Hey Gandhi, you wanna go overthrow the government? Come on, I'm bored...
Lenin, I've told you a thousand times not to interrupt me when I'm nonviolently making clothes! Find something different to do for a change. All you ever do is whine. Destroy the bourgeois...the state is evil...blah blah blah, constantly!
Gandhi, I swear you're the most boring revolutionary ever.
You know what Lenin? Fricking bite me.
Here's an interesting article I found online, which is a good explanation of how principles of nonviolence can work with....umm...violent revolution. Who'd have thought it? It turns out that Lenin and Gandhi are good complements to each other. Gandhi represents the spiritual principle of ahimsa, whereas Lenin represents Kshatriya ahimsa, or the ahimsa of the warrior. I will preface this interesting article with some appropriate quotes, of course. Don't ask me why I am about the quotes so much these days...it just happens sometimes.

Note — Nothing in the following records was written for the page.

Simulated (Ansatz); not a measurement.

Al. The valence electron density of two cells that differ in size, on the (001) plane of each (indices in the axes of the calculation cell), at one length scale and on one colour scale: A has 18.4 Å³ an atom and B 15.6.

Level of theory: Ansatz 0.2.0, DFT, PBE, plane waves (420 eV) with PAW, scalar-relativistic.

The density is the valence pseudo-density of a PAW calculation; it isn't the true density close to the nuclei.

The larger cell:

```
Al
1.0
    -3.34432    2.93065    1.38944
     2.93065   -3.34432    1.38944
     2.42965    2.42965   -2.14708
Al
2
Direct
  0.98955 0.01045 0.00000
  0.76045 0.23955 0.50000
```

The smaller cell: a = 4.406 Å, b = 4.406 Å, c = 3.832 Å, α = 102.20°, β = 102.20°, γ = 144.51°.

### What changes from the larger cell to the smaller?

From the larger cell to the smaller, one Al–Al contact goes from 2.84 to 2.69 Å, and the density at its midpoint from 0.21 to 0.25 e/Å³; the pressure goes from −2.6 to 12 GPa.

"Destroy all that which is evil,
so that which is good may flourish."
- The MacManus Brothers
"While the State exists, there can be no freedom. When there is freedom there will be no State."
Lenin
"The only tyrant I accept in this world is the still voice within."
Mohandas Gandhi
Now onto the meat o' the blog:
The Path of the Warrior
The Bhagavad-Gita, which teaches about the spiritual aspect of yoga in great detail, was taught on the battlefield, during a civil war. While some will say that this outer battlefield is a metaphor for an inner struggle, which is true, that an outer battle was involved is clear from many historical records from ancient India. Krishna, the great yoga teacher, encouraged his disciple Arjuna, who was a great warrior, to fight, though Arjuna was reluctant and wanted to follow a way of non-violence instead. Why did Krishna encourage Arjuna to fight?
There are two main types of ahimsa in the Yoga tradition. The first is ahimsa as a spiritual principle, that followed by monks, yogis and sadhus, which involves non-violence on all levels. The second is ahimsa as a political principle, the ahimsa of the warrior or the Kshatriya, that is followed by those who govern and protect society, which allows the use of violence to counter evil forces in the world, including to protect spiritual people, who often cannot defend themselves and become easy targets for worldly people. Krishna taught this Kshatriya ahimsa to Arjuna for the benefit of future generations. Sages before Krishna also taught this, like Vishvamitra who taught Rama and Lakshmana to destroy the evil forces that were persecuting spiritual people, so it is a very old tradition of India.
Yoga teaches us about the three great qualities of nature, the gunas of Prakriti, of sattva (harmony), rajas (action and aggression), and tamas (inertia, ignorance). There are several important laws of the interrelationship of these gunas. One important law is that sattva cannot defeat tamas. The quality of sattva being harmony, balance, meekness and surrender cannot break up the inertia of tamas, which is deep-seated anger rooted in ignorance, hatred and violence. For this the application of rajas or action to force change is required. Sattva or harmony cannot survive unless rajas is used to suppress tamas, which sees sattva as an unarmed enemy.
To put it more simply: Sattva means peace. Rajas means pain. Tamas means ignorance. Tamasic people being dull will only respond to pain. Only pain will bring about change for them. Otherwise they will continue, like a drug addict, in their destructive way of life.
The Kshatriya or warrior path is a common theme elsewhere in the Mahabharata, from which the Gita comes. The Mahabharata teaches that the masses of humanity are composed of mainly rajasic (egoistic) and tamasic (deluded) qualities, which makes them insensitive and unresponsive to sattvic (spiritual) methods. It states that if a ruler does not know how to properly apply the danda (rod), the symbol of punishment, that his subjects will end up "eating one another". Ahimsa as a spiritual principle should not violate common sense that requires a social order that has well-defined and fair laws and punishments to keep disintegrating influences in check.